BEIJING: China's central government is believed to be on the the verge of unveiling a major support package to help boost development and bring lasting stability in the far western Xinjiang region rocked by a deadly riot last year.
An imminent move has been heralded by measures earlier this year to lay the groundwork for a comprehensive support scheme.
From April 7 to May 8, government delegations from 19 affluent provinces and cities, including Beijing, Shanghai, Guangdong and Shenzhen, visited the Xinjiang Uygur Autonomous Region to discuss detailed plans to boost the region's development.
Under a "pairing assistance" model revealed by the central government at a high-level meeting on March 29 and 30, the 19 provinces and cities are each required to help support the development of different areas in Xinjiang. Guangdong, for instance, is mainly to assist the Shufu and Jiashi counties in the Kashgar Prefecture.
"Although Xinjiang has experienced rapid development in recent years, it is still lagging behind other provinces and facing restrictions in capital, technology, skills, management and other areas," said Dong Zhaowu, of the Xinjiang Autonomous Regional Academy of Social Sciences.
The "roadmap" unveiled at the March meeting is aimed at achieving a "marked" development in Xinjiang's economy and a "marked" improvement in living standards within five years.
It aims to narrow the gap between Xinjiang and other inland regions as much as possible over 10 years and guarantee that Xinjiang fulfills the goal of achieving a "moderately prosperous society in all aspects" by 2020.
"On its own resources and strength, it is hard for Xinjiang to resolve all the issues within a short period," Dong said.
In January, the Central Committee of the Communist Party of China (CPC) announced that a central work conference would be held this year to discuss Xinjiang's development, a top-level meeting widely expected to unveil a string of polices to boost development.
No official statement has been made about the specific date of the top-level conference, but analysts believe the March 29-30 meeting, attended by Vice Premier Li Keqiang and senior leader Zhou Yongkang, and the subsequent "investigation tours" by the 19 provinces and cities to Xinjiang are all "warm-up" moves for the event.
In addition, personnel changes in Xinjiang, in which former Party chief of Hunan Province Zhang Chunxian replaced Wang Lequan as Xinjiang's Party chief late last month, are also considered by some observers a harbinger of greater support.

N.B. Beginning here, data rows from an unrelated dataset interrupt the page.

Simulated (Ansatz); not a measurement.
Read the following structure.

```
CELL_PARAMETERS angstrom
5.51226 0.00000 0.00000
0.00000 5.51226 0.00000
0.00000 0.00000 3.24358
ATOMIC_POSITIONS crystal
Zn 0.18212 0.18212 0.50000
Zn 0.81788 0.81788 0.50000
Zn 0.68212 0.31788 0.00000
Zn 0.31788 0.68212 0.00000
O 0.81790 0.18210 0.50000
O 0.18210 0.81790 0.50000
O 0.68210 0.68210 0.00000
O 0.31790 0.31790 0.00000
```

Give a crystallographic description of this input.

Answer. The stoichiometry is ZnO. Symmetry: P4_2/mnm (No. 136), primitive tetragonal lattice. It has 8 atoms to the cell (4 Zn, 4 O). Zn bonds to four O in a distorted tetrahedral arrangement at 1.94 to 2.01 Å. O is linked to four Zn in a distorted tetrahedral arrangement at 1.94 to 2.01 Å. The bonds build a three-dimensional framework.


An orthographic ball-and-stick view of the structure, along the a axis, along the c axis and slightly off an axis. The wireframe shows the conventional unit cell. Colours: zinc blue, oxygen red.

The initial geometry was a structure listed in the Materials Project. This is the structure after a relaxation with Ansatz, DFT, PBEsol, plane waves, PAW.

"The central work conference is a very important meeting when Xinjiang's reform and opening-up and socialist modernization drive enter a critical period," Zhang was quoted as saying by Monday's Xinjiang Daily.
"Through the meeting, the CPC Central Committee is to mobilize the strength of the entire Party and the entire nation to ... guarantee that Xinjiang fulfills the goal of achieving a moderately prosperous society in all aspects at the same time as all other provinces and regions by 2020," he told Xinjiang officials in Beijing Sunday.
Ten months after the riot in the regional capital, Urumqi, that left 197 people dead and more than 1,700 injured in July last year, Internet services in Xinjiang had fully resumed, another sign the situation was returning to normal and the region was preparing for a fresh new start.